The brouhaha created by opposition parties over the release of the second draft of the National Register of Citizens for Assam, is manufactured. It is manufactured for the following reasons. One, the list is not a final document; that is still some months away. Two, those who do not find their names in the list can approach the authorities with the their claims and objections by citing evidence in favour of their inclusion. Three, the massive exercise to distinguish genuine citizens from illegal migrants from neighbouring Bangladesh has been conducted under the supervision of the Supreme Court. Four, the process is religion-neutral. And five, it is in keeping with long-standing demands made by the people of Assam to weed out infiltrators who have not just changed the demography of large parts of the State but also sought to appropriate resources of the State at their cost.
The Opposition, especially the Congress, the Left and the Trinamool Congress, have put forth the ‘humanitarian’ angle to justify their criticism. The Congress has claimed that the process conducted by the BJP-led regime at the Centre and in Assam, has been “tardy”. Trinamool Congress chief and West Bengal Chief Minister Mamata Banerjee alleged that people with Bengali names were deliberately excluded from the list. Even
Amnesty International has jumped into the fray. In the first place, those who ultimately fail to prove their credentials and find themselves out of the final NRC list, are not going to be instantly deported to wherever they came from, or cast into the sea. It is possible that, to begin with, they will have some of the privileges Indian citizens enjoy, curtailed. But eventually they need to be sent back. India cannot become a dumping ground for illegal migrants. A similar outrage had been witnessed in the case of nearly one million Rohingya Muslims who entered India illegally and continued to live illegally.
As of now, nearly 40 lakh persons have not made it to the NRC, and this includes almost 2.5 lakh “doubtful” voters and those whose cases had been referred to foreigners’ tribunals. As things stand, the Election of Commission will take a final call on the voting rights of these people; for the present, they will not have those rights, while other privileges, including Government subsidies etc, will be continue to be available to them. So, humanitarianism has not been thrown to the winds.
It is funny for the Congress to say that Indians are being made refugees in their own country. How does the party call people in Assam, who cannot substantiate their claim to be Indians, citizens of this country? The real Indian refugees are the Kashmiri Pandits, and various Congress regimes at the Centre and in Jammu & Kashmir have over the years failed to address their grievances. The reason why the Congress and the others are shedding tears for illegal migrants in Assam and elsewhere is that the latter have over the years been cultivated as vote-banks. They were given ration cards, voter identification cards, and even Aadhar cards. Indebted for these favours, they naturally voted for those who continued to legitimise their illegal stay.
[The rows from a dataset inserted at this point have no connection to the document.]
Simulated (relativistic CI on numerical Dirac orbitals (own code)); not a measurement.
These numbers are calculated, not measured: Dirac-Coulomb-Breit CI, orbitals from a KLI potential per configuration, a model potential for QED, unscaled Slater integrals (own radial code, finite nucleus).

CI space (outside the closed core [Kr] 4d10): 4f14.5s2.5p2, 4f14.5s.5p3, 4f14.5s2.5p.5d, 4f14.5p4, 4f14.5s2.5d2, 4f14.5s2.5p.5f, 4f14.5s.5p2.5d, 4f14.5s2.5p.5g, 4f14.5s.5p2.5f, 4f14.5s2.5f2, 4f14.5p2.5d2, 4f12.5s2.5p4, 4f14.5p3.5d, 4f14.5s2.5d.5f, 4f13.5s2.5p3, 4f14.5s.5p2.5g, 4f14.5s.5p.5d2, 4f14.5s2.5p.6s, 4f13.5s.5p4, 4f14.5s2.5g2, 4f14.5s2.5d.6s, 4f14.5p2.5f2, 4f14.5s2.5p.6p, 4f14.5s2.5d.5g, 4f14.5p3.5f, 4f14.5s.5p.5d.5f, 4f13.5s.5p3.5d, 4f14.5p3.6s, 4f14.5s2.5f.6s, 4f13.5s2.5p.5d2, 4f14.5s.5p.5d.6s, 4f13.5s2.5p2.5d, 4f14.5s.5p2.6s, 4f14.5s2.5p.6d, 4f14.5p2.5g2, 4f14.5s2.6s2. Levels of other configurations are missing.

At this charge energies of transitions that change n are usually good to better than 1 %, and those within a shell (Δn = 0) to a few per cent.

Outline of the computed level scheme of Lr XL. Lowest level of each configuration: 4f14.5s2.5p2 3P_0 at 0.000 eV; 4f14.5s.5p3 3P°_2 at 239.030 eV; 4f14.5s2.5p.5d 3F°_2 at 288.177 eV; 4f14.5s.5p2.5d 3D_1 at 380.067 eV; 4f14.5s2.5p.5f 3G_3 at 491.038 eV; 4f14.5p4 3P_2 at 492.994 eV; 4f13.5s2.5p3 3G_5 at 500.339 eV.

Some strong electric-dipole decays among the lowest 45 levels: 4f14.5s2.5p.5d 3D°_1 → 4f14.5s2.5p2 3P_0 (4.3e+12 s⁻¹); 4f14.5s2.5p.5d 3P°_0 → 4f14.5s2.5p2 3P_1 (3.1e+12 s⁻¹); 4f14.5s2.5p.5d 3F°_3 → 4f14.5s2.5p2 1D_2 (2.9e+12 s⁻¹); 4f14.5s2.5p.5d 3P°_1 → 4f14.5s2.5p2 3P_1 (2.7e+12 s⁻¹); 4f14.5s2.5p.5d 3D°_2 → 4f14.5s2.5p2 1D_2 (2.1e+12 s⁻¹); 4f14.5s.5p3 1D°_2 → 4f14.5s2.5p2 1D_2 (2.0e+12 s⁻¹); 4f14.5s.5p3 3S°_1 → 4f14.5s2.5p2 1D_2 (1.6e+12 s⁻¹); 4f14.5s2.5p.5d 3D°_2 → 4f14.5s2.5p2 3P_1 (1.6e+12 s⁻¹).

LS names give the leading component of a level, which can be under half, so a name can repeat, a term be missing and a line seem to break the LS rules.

The opposition has also added a communal twist to the exercise. It says that the BJP regime has been targeting people from a certain community (Muslims) in the preparation of the NRC. The fact is that a large number of the infiltrators who have crossed over from Bangladesh belong to the minority community, and so it is obvious that the vast majority of those who will be eventually left out will be those from this community. At the same time, there are also Hindus among the illegal migrants and they too will face the same standards in establishing their Indian identity. While the Congress is eager to reclaim its support among the Muslims of Assam, which it has substantially lost to some regional outfits there, the Trinamool Congress is determined to send a communal message to constituents in West Bengal. Indeed, that State too needs to be cleansed of illegal migrants — and they support the Trinamool Congress now, as they did the Left in the past years.
Those who argue that the issue of illegal migration in Assam has been blown out of proportion, should take a look at figures. At least nine districts of the State now have a Muslim presence that is over 50 per cent of the total population of those districts. In some districts, the figure is as high as 80 per cent. These are skyrocketed numbers when compared to the figures of the previous two Census reports. Only large-scale migration from neighbouring regions can explain the phenomenon. A similar situation is waiting to explode in West Bengal, where already a clutch of districts has seen dramatic shifts in demography.
Assam is now peaceful, but it was not always so since independence. It has seen various movements — which often turned violent — in favour of ethnic Assamese and against infiltration. Those in the forefront where organisations such as the Asom Gana Parishad and the All Assam Students Union. The 1985 Assam Accord signed between the Rajiv Gandhi Government and these outfits was mandated to settle the issue once and for all. But both in letter and in spirit, successive regimes at the Centre and in the State, primarily Congress-led ones, destroyed the accord. The net result was that illegal immigration continued unabated, resentment among legitimate citizens of Assam (and this includes Muslims) continued to grow, and the new BJP regime led by Sarbanand Sonowal in the State was faced with the onerous task of resolving the matter.
Now that the bull has been taken by the horns, neither the Centre nor the State should back down. It’s time to clean up. Let opposition parties cry foul, let so-called human rights activists shout from the rooftops, let politicians extract petty mileage. National interest is supreme.